From Publishers Weekly
Brown, whose novel Dirty Work was published to high praise last year, returns to short fiction in this virtuoso collection that parades a club of backwoods loners--men who swill too much beer, want too many women and write too many short stories. A casual glance suggests invasion of Raymond Carver territory, but Brown stakes out his own turf by dint of his integrity and wit; his heroes are savants of the down-and-out set, harrowingly aware of their own limitations without abandoning hope of salvation. Brown's people are disempowered but canny: at the end of "Falling Out of Love," the narrator says, "I saw with a sick feeling in my heart that our happy ending was about to take a turn for the worse." In "Discipline," presented as a play, a writer sentenced to "hacks' prison" comes before the parole board; he claims that the guard--a senior editor--has punished him for his poor writing by forcing him to prostitute himself. The final story, "92 Days," constitutes a type of coda: a man otherwise immolated in grief turns to fiction, embroiling his characters in situations that mirror his own desperation and abandoning them--and their stories--when he cannot construct solutions for them.
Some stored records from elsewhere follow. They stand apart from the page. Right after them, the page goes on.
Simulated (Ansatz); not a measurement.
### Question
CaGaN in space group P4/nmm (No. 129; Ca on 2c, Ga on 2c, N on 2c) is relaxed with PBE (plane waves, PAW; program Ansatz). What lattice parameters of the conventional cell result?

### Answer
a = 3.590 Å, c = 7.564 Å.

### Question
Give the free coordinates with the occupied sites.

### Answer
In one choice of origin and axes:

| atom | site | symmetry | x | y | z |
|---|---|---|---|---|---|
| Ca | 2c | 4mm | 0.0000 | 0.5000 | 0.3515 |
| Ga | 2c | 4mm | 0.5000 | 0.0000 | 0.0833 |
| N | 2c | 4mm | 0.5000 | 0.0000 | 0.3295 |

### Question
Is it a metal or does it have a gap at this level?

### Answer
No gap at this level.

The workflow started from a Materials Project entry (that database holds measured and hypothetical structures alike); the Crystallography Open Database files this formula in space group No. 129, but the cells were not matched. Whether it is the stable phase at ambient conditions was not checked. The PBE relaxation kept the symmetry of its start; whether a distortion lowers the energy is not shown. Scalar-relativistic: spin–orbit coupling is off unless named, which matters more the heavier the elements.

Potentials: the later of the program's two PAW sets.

Copyright 1990 Reed Business Information, Inc.
From Library Journal
From the author of Dirty Work , a searing war/antiwar novel ( LJ 7/89), comes a rich, moody collection of stories. All feature male protagonists of the beer-drinking, pick-up truck-driving persuasion, who are awkwardly trying to relate to women in a raunchy, sentimental way. Most seem stranded by a failure to communicate, a yearning to connect with others. "Discipline" is a different style, effectively told as a courtroom interrogation. The final long story, "92 Days," is an almost too-real chronicle of a writer trying to get published, struggling with a lack of money and a bitter ex-wife, drinking too much, but still driven by the need to write. Brown, an ex-firefighter from Oxford, Mississippi, might just become another powerhouse Southern writer.